-
Notifications
You must be signed in to change notification settings - Fork 131
Description
Introduction
We have been using River for about a year, and we’ve had almost no issues that we couldn’t solve by tuning the configs or modifying the workers. Overall, we are very satisfied. However, in the last week, we encountered an issue twice that we haven’t been able to resolve yet.
We have the following versions in production:
github.com/riverqueue/river v0.20.2
github.com/riverqueue/river/riverdriver/riverpgxv5 v0.20.2
github.com/riverqueue/river/rivertype v0.20.2
Use-case
We run a go app in k8s, the rest API pods emit events, we insert these events to postgres as river jobs, and another deployment with river workers in it processes the events (make HTTP calls for the webhook subscriptions).
The problem
We noticed that fewer webhook calls were being made that the usual.
We checked what's happening in our DB with select state, count(*) from webhooks.river_job;:
state | count
-----------+--------
available | 1.404
completed | 272.082
discarded | 44.583
retryable | 98.424
running | 2.739
Then we checked the error fields of the retryable jobs, and all of them errored with "Job rescued by rescuer".
We initially thought our workers couldn't process the jobs in time, but we only do an HTTP call in each job which has a 2 second timeout, so we were almost certain it's not the case.
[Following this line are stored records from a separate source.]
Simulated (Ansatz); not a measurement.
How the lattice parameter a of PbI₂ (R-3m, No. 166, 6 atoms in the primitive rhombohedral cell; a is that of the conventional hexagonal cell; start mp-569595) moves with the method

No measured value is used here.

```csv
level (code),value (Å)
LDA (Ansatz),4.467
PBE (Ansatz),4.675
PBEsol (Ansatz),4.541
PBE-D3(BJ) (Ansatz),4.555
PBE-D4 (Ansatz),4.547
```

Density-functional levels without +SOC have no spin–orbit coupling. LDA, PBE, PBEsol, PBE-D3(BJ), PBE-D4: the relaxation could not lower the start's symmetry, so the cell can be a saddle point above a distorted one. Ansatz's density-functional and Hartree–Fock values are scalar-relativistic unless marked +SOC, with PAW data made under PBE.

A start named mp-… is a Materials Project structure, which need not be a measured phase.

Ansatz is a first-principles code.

Then we found many BatchCompleter: Completer error (will retry after sleep) and BatchCompleter: Too many errors; giving up log entries, all showing timeout: context deadline exceeded error. There were also JobScheduler: Error scheduling jobs and Elector: Error attempting reelection errors with the same context deadline exceeded cause.
For postgres we have a 4vCPU 16GB memory Cloud SQL instance. (Which is shared among some apps, but the current one is the most significant.)

Here we see a significant increase in IO wait. We eventually switch to maintenance mode around 7:30PM and tried to fix the error, that's why the load decreased, it wasn't natural. (The horizontal line in the chart is a different metric, it does not mean we hit the CPU limit or something. The CPU utilization was ~70-80% so we never hit 100%, when we doulbed the resources the utilization was ~60%.)
What we tried
- We deleted all the completed jobs, but the issue persisted
- We updated all the retryable and running jobs to available status, but the issue persisted
- We increased the DB resources to 8vCPU 32GB ram, the issue persisted
- We stopped the app completely, removed everything but the 120k available jobs from the river_jobs table, did a VACUUM, but when we started the app, the
BatchCompleter: Completer error (will retry after sleep)errors appeared almost instantly, and only ~30% of the jobs were completed, the rest stayed in running, eventually in retryable state.
Now we will update river to the newest version, and see if the issue appears again.
We don't expect anyone to solve our problems, but we are curious if you seen something similar before, or have some tips what might be causing this behavior.
Another minor detail is that we use river in multiple databases in this cluster, even in multiple schemas in the same database, in case this has anything to do with our issue.